Suppose the acceleration due to gravity at the earth's surface is \(g \text{ m/s}^2\) and at the surface of moon it is \(g' \text{ m/s}^2\). An M kg passenger goes from the earth to the moon in a spaceship moving with a constant velocity (Neglect all other objects in the sky). Which curve best represents the weight (net gravitational force) as a function of time?

Let the mass of the Earth be \(M_e\), the mass of the Moon be \(M_m\), and the distance between their centers be \(d\).

When the spaceship is at a distance \(r\) from the center of the Earth, the net gravitational force on the passenger of mass \(M\) is given by:
\(F_{net} = \dfrac{G M_e M}{r^2} - \dfrac{G M_m M}{(d-r)^2}\)

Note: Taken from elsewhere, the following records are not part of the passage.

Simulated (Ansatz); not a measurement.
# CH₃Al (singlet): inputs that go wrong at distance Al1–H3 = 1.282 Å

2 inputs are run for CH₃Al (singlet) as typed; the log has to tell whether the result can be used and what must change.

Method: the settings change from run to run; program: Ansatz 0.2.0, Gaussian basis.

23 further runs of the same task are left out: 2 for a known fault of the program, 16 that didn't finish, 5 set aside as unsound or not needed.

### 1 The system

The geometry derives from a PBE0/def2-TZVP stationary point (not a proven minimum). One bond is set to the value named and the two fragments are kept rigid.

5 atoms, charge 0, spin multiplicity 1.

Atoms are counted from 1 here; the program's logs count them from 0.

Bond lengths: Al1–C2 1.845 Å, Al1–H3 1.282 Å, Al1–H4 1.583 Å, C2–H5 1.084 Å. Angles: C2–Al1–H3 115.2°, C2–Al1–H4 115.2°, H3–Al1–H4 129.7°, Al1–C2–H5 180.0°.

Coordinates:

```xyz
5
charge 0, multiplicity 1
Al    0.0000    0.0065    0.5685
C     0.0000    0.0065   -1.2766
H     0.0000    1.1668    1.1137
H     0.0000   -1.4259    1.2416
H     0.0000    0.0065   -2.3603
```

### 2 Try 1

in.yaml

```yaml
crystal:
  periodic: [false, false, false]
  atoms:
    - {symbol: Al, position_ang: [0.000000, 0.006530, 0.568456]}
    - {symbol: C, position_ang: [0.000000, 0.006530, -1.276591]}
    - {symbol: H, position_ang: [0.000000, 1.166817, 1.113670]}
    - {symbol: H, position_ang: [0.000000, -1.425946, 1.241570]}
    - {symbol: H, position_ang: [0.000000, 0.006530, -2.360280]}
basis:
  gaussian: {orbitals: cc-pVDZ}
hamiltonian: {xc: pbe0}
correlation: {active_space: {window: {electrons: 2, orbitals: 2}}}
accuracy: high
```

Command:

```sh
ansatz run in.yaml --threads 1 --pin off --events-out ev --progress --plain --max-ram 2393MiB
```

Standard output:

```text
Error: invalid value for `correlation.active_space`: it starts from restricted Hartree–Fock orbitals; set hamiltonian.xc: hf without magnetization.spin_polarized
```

Since the spaceship moves with a constant velocity, the distance \(r\) increases linearly with time \(t\).

At the surface of the Earth (\(t = 0\)), the gravitational pull of the Moon is negligible, so the net force is approximately the weight on Earth:
\(F_{net} \approx \dfrac{G M_e M}{R_e^2} = Mg\)

As the spaceship travels towards the Moon, the Earth's gravitational pull decreases while the Moon's pull increases. At a specific point called the neutral point, the two gravitational forces become equal in magnitude and opposite in direction, making the net gravitational force zero.

Since the Earth is much more massive than the Moon (\(M_e \approx 81 M_m\)), this neutral point lies much closer to the Moon. Thus, the net force becomes zero at a time closer to \(t_0\).

Beyond the neutral point, the Moon's gravitational pull dominates. At the surface of the Moon (\(t = t_0\)), the net force is approximately the weight on the Moon:
\(|F_{net}| \approx \dfrac{G M_m M}{R_m^2} = Mg'\)

The weight of the passenger is the magnitude of the net gravitational force, which cannot be negative. It starts at \(Mg\), decreases to zero at the neutral point (closer to \(t_0\)), and then increases to \(Mg'\).

Curve C is the only graph that correctly represents this behavior, as it touches zero and then rises to \(Mg'\).

Answer: C